CECL: managing implementation through collaboration
The accounting standard Current Expected Credit Loss (CECL), which requires banks to calculate expected credit losses and incorporate resulting provisions into its P&L statements, necessitates a flexible, adaptable technology solution that will enable closer collaboration among finance, risk and reporting functions.
Will Newcomer, VP of product and strategy, and Bart Everaert, market manager, risk and finance, Wolters Kluwer in the Americas, examine what a suitable technology solution for banks impacted by the standard looks like.
The deadline to CECL, the equivalent protocol from the Financial Accounting Standards Board (FASB) for predicting the extent and impact of credit impairments, is determined by a business’s fiscal year, whether it is a Securities and Exchange Commission (SEC) filer and whether it meets the definition of a public business entity (PBE). It will be the first day of the fiscal year beginning after 15 December 2019, for financial companies that have publicly held equity and that meet the definition of a US SEC filer (1 January 2020 for calendar-year entities). All others will have a year after that to get the job done.
That means the leaders of institutions that adhere to US GAAP will have to start thinking about the changes they will need to make between now and then to their technology and their activities overall. If they run global enterprises that answer to the FASB and IASB in different jurisdictions, moreover they are likely to find that the race to implement IFRS 9 has been merely the first of two heats.
CECL: the movie
Whereas other supervisory frameworks provide a snapshot of an institution at one or a few points in the year, CECL is more like a movie that tells the story of its life, warts and all. Especially the warts, in fact, considering the extreme provisioning procedures under the lifetime-loss rule.
It’s not an obscure art house film that few people will ever see, either. CECL calculations involve forecasts and educated guesses, but this is no mere what-if exercise. The results will determine real-world provisions and therefore real-world profits under ordinary operating conditions.

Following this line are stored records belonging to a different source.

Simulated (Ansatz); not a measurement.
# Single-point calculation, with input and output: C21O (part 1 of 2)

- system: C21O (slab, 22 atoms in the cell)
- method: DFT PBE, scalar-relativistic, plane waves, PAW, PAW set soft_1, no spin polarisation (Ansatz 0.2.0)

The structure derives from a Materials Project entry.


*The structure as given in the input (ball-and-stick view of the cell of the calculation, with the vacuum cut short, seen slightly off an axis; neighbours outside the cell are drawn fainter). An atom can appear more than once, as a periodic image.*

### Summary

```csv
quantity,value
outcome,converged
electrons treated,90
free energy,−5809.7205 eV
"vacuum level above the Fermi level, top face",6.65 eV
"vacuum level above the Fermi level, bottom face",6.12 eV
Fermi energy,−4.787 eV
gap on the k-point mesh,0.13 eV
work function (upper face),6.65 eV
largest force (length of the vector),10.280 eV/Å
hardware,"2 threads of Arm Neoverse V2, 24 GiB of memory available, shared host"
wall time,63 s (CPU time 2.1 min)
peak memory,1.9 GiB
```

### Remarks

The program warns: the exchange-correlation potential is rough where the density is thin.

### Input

Compliance with the standard, therefore, is akin to producing a documentary, albeit one where viewpoints are often presented as facts, and not a fictionalised account. It’s one that will be scrutinised by a wide and influential audience – in the boardroom, at agencies like the Fed and the SEC, and on Wall Street – that will not hesitate to offer judgments on an organisation’s management, particularly regarding its use of capital.
CECL will require institutions to come up with their best estimate of credit impairments using their best predictions of the operating environment that they will face. They will have to supply much of this information daily. And the results will not be regarded merely as the outcome of a hypothetical exercise; they will be factored into the financial statements presented to regulators, the board and investors and treated as a testament to their credit risk and capital management prowess.
As they set about implementing CECL, that prospect should force executives to contemplate another hypothetical: What if a model that is poorly thought out or poorly executed, or perhaps data management processes that are not up to the daily grind of CECL calculations, gets it wrong and generates provision forecasts that are too low or too high when regulators and the stock market demand that they be just right? With so much on the line, an institution’s personnel must work together as never before, with all functions, particularly finance, risk and reporting, performing in concert.
Speaking with a common voice
They should be of like minds and speak with a common voice. And they will need tools that are organized the same way, as a fully integrated solution that doesn’t just conform to the desired holistic organizational structure, but strengthens it. The need to be right, right at the start and in the most efficient and economical – in time and money – way, means that institutions should put their best people on the job. They, in turn, will need the support of specialists that offer the best technology, experience and expertise.
Together they can implement a CECL solution that is flexible, adaptable, consistent and, perhaps most important, durable so that it will be able to perform a range of complex operations simply and elegantly, and then perform them repeatedly.
Just how formidable a challenge an institution will face in putting CECL into effect depends substantially on how far along the road it has gone toward integrating key departments, particularly risk, finance and reporting, and following the other guidelines set by the BCBS and the accounting standards boards, such as adopting a more forward-thinking approach and greater flexibility in decision making. If material progress has already been made in these areas, then preparing for the new standard will be mainly an engineering problem. Such well positioned businesses will have to upgrade and/or reconfigure systems to calculate impairment allowances and their impact on the profit-and-loss statement, capital requirements and other key metrics, and to produce the relevant disclosures for supervisory authorities.
For institutions that still have a compartmentalised, siloed organizational structure in place, a more thorough, comprehensive overhaul will be in order, and sooner rather than later. Enhancing communication and cooperation among a bank’s key functions is emphasised by regulators and accounting standard setters across the board.
The need to heed that advice may be most acute, however, when it comes to implementing CECL.